NotEntirelyConfused
Power User
- Joined
- May 15, 2024
- Posts
- 108
Hm. OK, let me ask a more limited question then: In practice, does cooling a chip to subarctic temperatures change the timing?“It’s complicated.” There are at least two effects that come to mind. First, as temperature increases, the transistor threshold voltage decreases because the fermi level decreases due to more carriers being elevated into the conduction band by thermal kinetic energy. By itself, this would actually increase transistor speed (but cause other problems like noise sensitivity) because it takes less voltage swing to “switch” the transistor. That doesn’t necessarily make a circuit faster, though, because now it’s more sensitive to noise spikes and may take longer to settle into the final result. Anyway, the “toggle frequency” of a transistor would decrease linearly with increasing temperature. (or at least pretty linearly. I’d have to think about all the various factors that play into threshold voltage and think about whether any others are sensitive to temperature).
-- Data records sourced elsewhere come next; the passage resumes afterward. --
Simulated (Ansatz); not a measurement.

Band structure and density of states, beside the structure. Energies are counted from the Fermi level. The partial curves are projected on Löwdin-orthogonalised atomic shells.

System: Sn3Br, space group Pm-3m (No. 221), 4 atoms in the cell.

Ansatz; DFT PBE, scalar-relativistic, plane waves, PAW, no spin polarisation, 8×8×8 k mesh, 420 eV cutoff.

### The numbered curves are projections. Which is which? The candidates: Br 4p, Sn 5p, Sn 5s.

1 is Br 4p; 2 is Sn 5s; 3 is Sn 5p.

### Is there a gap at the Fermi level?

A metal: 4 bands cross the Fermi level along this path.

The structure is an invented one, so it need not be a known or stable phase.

The bigger factor, though, is channel resistance. As temperature increases, channel resistance (between the source and drain) increases exponentially, and the slope will be much bigger than the threshold voltage slope. Note that there are a bunch of competing effects here, too. Increased carrier concentration decreases resistance with increasing temperature, but the carrier concentration increase due to temperature in the channel is dwarfed by the free carriers present due to doping, so other effects - thermal scattering - dominate and increase the resistance.
I have been wondering for a while *why* it's possible to run Intel x86 chips at dramatically higher clocks - over 9GHz, in at least one case. The two competing possible answers I can see are:
1) Intel has left tons of complexity on the table in each pipeline stage (and everywhere else in the chip)- or put it another way, each stage is done with its work with tons of time to spare, which seems wasteful, or
2) Cooling the chip that much reduces transistor latency (I'm sorry, there's a term of art for this that is escaping me at the moment) enough to allow for this extreme overclocking.
... or is there a third option I'm missing?